Update: Problem was incomplete documentation, event dispatcher passing kwargs to the hook function.
I have a list of about 30k URLs that I want to check for various strings. I have a working version of this script using Requests & BeautifulSoup, but it doesn't use threading or asynchronous requests so it's incredibly slow.
Ultimately what I would like to do is cache the html for each URL so I can run multiple checks without making redundant HTTP requests to each site. If I have a function that will store the html, what's the best way to asynchronously send the HTTP GET requests and then pass the response objects?

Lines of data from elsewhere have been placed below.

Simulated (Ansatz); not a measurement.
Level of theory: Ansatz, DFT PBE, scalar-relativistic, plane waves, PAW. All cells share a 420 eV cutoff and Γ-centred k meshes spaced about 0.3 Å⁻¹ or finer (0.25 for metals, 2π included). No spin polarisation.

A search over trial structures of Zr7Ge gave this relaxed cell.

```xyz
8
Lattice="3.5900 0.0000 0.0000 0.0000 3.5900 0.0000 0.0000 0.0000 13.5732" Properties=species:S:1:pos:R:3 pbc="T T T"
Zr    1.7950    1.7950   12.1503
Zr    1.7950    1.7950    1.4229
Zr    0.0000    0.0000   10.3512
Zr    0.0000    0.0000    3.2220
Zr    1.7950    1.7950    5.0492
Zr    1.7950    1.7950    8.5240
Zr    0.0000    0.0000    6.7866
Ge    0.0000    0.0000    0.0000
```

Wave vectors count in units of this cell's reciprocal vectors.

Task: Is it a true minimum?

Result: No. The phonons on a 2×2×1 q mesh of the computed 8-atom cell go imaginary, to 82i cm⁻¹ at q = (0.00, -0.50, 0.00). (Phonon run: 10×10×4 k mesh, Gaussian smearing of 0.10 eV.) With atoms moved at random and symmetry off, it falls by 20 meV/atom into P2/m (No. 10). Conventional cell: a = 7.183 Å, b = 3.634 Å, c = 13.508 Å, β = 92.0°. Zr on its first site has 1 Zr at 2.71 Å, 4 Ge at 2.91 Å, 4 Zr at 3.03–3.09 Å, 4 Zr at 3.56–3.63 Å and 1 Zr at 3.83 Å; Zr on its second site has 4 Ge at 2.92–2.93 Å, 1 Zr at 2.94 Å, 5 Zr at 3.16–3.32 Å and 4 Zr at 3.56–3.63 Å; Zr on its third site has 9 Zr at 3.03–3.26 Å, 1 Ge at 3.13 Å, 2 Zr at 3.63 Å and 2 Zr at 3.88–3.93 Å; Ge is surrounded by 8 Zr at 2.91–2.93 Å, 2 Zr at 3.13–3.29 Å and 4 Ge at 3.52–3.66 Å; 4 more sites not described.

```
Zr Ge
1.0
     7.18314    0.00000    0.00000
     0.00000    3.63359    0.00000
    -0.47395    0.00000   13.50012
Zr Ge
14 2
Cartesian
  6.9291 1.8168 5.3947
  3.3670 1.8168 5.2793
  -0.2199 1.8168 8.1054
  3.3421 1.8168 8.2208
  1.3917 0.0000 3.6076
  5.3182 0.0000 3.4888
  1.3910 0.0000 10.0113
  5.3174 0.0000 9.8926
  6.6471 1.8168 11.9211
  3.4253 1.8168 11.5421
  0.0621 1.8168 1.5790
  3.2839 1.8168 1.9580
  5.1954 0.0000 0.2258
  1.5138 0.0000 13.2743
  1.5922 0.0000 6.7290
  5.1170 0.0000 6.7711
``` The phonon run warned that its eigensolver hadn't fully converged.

I've been trying to use Grequests (as described here) and the "hooks" parameter, but I'm getting errors and the documentation doesn't go very in-depth. So I'm hoping someone with more experience can shed some light.
Here's a simplified example of what I'm trying to accomplish:
urls = ['http://www.google.com/finance','http://finance.yahoo.com/','http://www.bloomberg.com/']
sites = 
for u in url_list:
rs = grequests.get(u, hooks=dict(response=print_url))
TypeError: print_url() got an unexpected keyword argument 'verify'
<Greenlet at 0x32803d8L: <bound method AsyncRequest.send of <grequests.AsyncRequest object at 0x00000000028D2160>>
(stream=False)> failed with TypeError
I tried your code and could get it work by adding an additional parameter kwargs to your print_url function.
def print_url(r, **kwargs): print r.url
I figured what was wrong in this other stackoverlow question: Problems with hooks using Requests Python package.
It seems when you use the response hook in grequests you need to add **kwargs in your callback definition.